He really had a clear vision on what he wanted these to be, which was very character-oriented pieces to show the ramifications of what our heroes would be dealing with with these new powers. So I came up with the story and he loved it. And that was it.

And then I got to talk with Francis about a lot of stuff. That's the key part of this stuff — working with Geoff and Francis, and it doesn't feel like work. It just feels like a bunch of guys sitting around, talking through stories and throwing ideas out. It was a blast and a pleasure to be a part of this thing.

Credit: DC Comics

Nrama: Francis, I know you and Geoff are also friends, having worked together in the past. Was your process the same as what happened with Pete?

Francis Manapul: Yeah, to be honest, it was just Geoff and I catching up for some drinks. He was in Toronto. At the time, I think I told him I was going to pull the trigger and leave Detective Comics. We were discussing stories, and he was telling me about this story he wanted to do in Justice League with Mister Miracle. And he'd mentioned that Jason was going to take some personal time off.

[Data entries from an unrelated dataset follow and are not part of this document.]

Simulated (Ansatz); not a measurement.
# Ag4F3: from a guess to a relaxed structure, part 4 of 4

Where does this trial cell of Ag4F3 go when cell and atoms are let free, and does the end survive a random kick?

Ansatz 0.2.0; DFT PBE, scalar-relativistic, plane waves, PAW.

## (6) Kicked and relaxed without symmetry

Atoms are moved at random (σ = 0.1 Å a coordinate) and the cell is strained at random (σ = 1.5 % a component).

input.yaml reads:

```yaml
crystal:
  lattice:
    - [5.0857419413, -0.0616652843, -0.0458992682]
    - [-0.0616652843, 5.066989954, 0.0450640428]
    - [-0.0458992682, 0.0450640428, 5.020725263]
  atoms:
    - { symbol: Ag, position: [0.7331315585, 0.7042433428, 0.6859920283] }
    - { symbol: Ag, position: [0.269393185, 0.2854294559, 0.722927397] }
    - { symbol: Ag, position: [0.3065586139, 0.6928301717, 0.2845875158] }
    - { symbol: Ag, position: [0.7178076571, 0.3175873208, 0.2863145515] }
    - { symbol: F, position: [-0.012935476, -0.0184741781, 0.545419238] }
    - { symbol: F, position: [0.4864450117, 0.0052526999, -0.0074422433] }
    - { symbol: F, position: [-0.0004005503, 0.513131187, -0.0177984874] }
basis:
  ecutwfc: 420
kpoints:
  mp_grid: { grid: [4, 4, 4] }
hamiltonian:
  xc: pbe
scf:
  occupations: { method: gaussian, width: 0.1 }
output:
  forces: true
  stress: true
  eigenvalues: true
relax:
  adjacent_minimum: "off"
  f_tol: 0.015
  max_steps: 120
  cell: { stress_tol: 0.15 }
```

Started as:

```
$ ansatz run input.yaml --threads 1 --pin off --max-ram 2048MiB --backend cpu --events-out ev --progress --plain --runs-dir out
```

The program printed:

And you know, the timing of this couldn't work out better. I love working with Geoff, and it just made sense.

There, it was just going to be the two issues of Justice League, and then it expanded into these one-shots. Geoff knows I also enjoy writing, and he gave me the opportunity to write the Superman and Lex one-shots as well.

With the art, I'm getting to do all the covers, and the interiors for Justice League and coloring them.

Nrama: So much work.

Credit: DC Comics

Manapul: It was a pretty big undertaking for me. I feel like I've been running around the track for a while on this.

Nrama: Are you an expert on each of these "god" versions of the Justice League?

Manapul: Visually, I am — Geoff and I discussed what was going on with each character, and I tried to make sure the visuals reflected where they were going with the character. And then I know a lot about where Superman and Lex are going. Each of the individual writers took the ball and ran, expanding on what Geoff had planned out.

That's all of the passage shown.